Discovering John MacMurray
Discovering John MacMurray
Sunday, 11 July 2004
•Does the distinction between enjoying yourself in your friend’s company and enjoying your friends seem a too subtle philosopher’s distinction?
•You shall not use a person for your own ends, or indeed for any ends, individual or social.
•When you live to please people you destroy emotional sincerity.
•Men and women must enter into relationships not as male and female but as human beings equally.
•The husband and the wife are specialised in their own directions. The further each develops in his or her own function the wider the gulf. They come to depend upon each other and so lose their integrity.
•When any fellowship becomes exclusive it ceases to be a real fellowship and becomes a mere defensive alliance to safeguard common interests.
These are quotes from John MacMurray’s book ‘Reason and Emotion’ which is a book of transcripts from lectures he gave back in the 1930s. I’m grateful to him. He articulates so well what I have been clumsily trying to say about relationships. Discovering his work right now is more than a little helpful.

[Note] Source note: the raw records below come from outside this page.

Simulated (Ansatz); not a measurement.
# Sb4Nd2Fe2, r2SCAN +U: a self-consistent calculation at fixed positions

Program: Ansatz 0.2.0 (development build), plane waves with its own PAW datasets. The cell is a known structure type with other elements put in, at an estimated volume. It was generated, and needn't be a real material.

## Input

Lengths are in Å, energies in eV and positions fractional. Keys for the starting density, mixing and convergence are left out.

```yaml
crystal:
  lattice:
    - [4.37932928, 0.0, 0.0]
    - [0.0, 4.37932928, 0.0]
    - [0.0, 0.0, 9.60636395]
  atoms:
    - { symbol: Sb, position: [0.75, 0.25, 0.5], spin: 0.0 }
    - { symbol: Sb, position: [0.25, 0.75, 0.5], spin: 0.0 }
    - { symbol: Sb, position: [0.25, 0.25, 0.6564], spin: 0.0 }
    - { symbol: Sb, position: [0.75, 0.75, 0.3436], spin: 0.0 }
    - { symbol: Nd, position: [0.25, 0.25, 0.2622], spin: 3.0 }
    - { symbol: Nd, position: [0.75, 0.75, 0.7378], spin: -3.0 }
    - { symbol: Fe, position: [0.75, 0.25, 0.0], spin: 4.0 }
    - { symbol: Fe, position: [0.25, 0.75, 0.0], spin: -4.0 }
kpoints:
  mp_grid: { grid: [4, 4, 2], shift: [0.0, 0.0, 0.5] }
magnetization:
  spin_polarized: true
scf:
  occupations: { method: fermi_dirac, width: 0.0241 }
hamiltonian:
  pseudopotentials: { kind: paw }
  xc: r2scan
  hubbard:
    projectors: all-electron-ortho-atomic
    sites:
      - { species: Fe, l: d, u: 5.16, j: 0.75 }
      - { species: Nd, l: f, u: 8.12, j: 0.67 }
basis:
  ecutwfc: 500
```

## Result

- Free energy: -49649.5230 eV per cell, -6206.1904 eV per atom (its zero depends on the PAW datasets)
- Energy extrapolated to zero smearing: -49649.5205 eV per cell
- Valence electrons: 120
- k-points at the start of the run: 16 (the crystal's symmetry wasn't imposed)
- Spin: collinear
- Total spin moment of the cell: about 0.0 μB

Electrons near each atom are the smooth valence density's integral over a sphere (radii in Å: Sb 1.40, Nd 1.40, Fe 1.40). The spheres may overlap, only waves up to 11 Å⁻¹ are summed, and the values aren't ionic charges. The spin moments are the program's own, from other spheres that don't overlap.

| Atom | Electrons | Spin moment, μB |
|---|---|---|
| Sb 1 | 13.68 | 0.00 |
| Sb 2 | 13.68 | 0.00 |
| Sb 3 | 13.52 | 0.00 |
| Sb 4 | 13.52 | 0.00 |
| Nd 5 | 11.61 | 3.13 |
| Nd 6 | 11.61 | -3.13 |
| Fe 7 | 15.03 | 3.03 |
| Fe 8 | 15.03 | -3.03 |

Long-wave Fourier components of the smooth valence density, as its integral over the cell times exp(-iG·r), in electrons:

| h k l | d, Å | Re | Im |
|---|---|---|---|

His central theme is the emotional life and how it is in such a bad state. He argues that reason is just as common to emotion as it is to intellect. He talks about emotional rationality and emotional sincerity (defined by him as ‘chastity’) suggesting that there is a reasonableness and an appropriateness, a moral order even, to emotions. The consequences of being insincere emotionally, of not being chaste, and by and large we aren’t according to him, are disastrous. Although our culture is extremely clever intellectually, emotionally it is retarded. He thinks sincerity in our emotional and relationship lives is very much needed.
This man’s subject matter feels modern, in particular regard to the need for equality of the sexes as well as the need for emotional intelligence (the contemporary term). As an intellectual he has been prescient given he was writing in the 1930s before the full horror of the Nazis had emerged. That a very short while later Europe would bring itself close to destruction would probably not have surprised him.
Interestingly, Tony Blair was introduced to MacMurray and his philosophy as a student at Oxford in the 1970s. It has been said he was something of a philosophical mentor to the PM and turned him to socialism. Despite Blair being about as far from socialist as you might imagine, there is something quite synchronistic about that, given I found Reason & Emotion in a charity bookshop just round from Fettes College where I had been walking. That was where Blair was educated and I had been thinking about him.